We were two days in to middle school camp and I had a middle school girl who refused to shower. We’d hiked up the mountain, played various outdoor games, slept in un-insulated cabins, but she wouldn’t budge. She did not want to shower.
We all remember middle school. Those awkward days of not knowing your own body well enough to predict its needs or sometimes even its movements. Body odor is a fairly new concept.
I sat next to her in front of our main lodge during some free time. We were quiet for a moment. I’d never read the section of the manual that explained how to convince a 12-year-old girl to shower.
I tried reasoning with her. Making up rules.
“We have to shower. It’s a rule at camp,” I said. I tried good counselor. Tough counselor. Nothing seemed effective.
She nodded mildly but I could tell she wasn’t convinced. She was still wearing the same blue sweatshirt she had worn when she got off the bus three days ago.
Then I started telling them stories before bed. As we lay there in the darkness of our cabin at 10 p.m. each night, listening to the wind in the pines outside or the chatter of insects, I made up stories about princesses and coconut cake and talking parrots. The room would quiet of nervous whispers and the sound of sleeping bags turning and turning again. Eventually their breathing evened and they slept.

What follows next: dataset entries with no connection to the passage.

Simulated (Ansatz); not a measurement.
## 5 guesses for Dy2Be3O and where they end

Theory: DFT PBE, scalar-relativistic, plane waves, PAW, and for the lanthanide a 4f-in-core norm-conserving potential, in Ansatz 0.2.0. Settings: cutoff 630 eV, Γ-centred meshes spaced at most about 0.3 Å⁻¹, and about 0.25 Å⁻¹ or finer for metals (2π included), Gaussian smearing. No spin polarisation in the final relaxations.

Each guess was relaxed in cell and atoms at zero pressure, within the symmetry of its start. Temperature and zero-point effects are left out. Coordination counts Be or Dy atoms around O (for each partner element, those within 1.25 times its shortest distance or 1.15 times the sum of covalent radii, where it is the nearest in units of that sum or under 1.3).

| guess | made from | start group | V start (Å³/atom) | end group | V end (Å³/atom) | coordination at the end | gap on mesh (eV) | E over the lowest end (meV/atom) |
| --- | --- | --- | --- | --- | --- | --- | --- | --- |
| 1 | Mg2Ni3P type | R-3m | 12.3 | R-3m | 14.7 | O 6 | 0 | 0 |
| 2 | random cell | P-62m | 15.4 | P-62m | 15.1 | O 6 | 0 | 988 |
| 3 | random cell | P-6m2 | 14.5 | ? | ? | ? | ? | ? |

And one day, she showered.
Camp is about a lot of things, like learning how to fish or making a popsicle stick boat. It’s about exploring the natural world and what’s in your own head. But camp is also about growing. It’s about not showering because you’re convinced you can still smell your mom on your sweatshirt. It’s about listening to stories in bed at night until you fall dead asleep from running, singing, and laughing all day long.
Camp changes people, often in ways they don’t realize or intend. It provides experiences and opportunities no other human environment can. It allows us to grow in ways we didn’t realize we needed to grow.
Even if that’s just being able to shower three days in.